Pick a song, and ten stick figures dance to it. The trick is they'll dance to whatever you give them: a track from the library, an MP3 you just uploaded, whatever you found on YouTube.
When the audio plays, the browser runs an FFT on it. FFT is basically a way of asking "how much bass is in this sound right now? how much mid? how much treble?" It splits the audio into frequency bands.
On every beat, each stickman grabs a new dance move, weighted by the current tempo.
The stick figures are Three.js. Each one is a rigged skeleton, and the picked move animates the joints. If a chorus is detected, then the stickman will breakout into a special dance scene (if the algorithm works correctly. Turns out its pretty hard lol)
Finding the chorus is its own little puzzle, and I do it two different ways depending on the song.
For library tracks, a Node script measures which of the 12 notes are sounding at every beat, then looks for sections that show up more than once with the same harmonic shape. The longest, most repeated, loudest section wins. That's the chorus.
For uploaded MP3s, I can't do that offline pass, so the browser just watches live audio energy. When it crosses a high enough threshold for long enough, the stickmen treat it as chorus and break out the bigger moves.

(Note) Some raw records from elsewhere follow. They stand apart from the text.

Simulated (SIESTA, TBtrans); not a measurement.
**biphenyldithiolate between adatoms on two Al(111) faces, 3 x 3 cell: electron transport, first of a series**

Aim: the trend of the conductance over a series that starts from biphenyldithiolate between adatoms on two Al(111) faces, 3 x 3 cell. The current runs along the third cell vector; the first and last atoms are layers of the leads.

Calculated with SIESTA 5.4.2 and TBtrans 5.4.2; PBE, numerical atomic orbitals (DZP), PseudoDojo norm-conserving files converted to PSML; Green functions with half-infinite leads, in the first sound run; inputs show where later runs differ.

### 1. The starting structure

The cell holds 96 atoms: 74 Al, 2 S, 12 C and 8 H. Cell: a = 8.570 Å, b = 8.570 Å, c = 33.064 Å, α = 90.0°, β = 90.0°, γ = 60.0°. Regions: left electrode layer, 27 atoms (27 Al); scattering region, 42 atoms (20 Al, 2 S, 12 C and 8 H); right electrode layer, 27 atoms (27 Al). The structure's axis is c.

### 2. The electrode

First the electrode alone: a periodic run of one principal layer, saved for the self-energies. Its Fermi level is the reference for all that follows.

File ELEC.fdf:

The offline detector builds a self-similarity matrix: an N×N grid where each cell is the cosine similarity between two beats' chroma vectors. Repeating sections show up as bright diagonal stripes offset from the main diagonal. I sweep across lags, smooth each diagonal with a box filter, threshold at 0.55, and treat any stripe at least 12 beats long (about 3 bars in 4/4) as a candidate. Overlapping repeats merge into instances, instances connect into sections, and the section with the highest repetition² × loudness × brightness × vocal-proxy score wins. If nothing beats the runner-up by 1.3×, I throw the result out and the runtime falls back to live energy thresholding.
Soooo I was worried about the legality of hosting MP3s directly on the site. So I wrote a small YouTube embedder that streams the audio from YouTube instead.
The catch is that running FFT analysis live on a YouTube stream is rough. The audio comes through a sandboxed iframe and the browser doesn't hand you the raw waveform the way it does for an uploaded file. So for every track in the library, I run a separate Node script ahead of time that fetches the audio, runs the FFT, and saves the result as a JSON file. The browser just loads that file and choreographs from it.
That's why the library is fixed. Every track in it has a pre-rendered FFT file. If you upload your own MP3, the analysis happens live in the browser instead.
The same FFT math runs Shazam (matching a song from a few seconds of audio), MP3 compression (deciding what parts of a sound you won't miss), and the background-noise filter on every phone call you've ever made. It is quietly everywhere.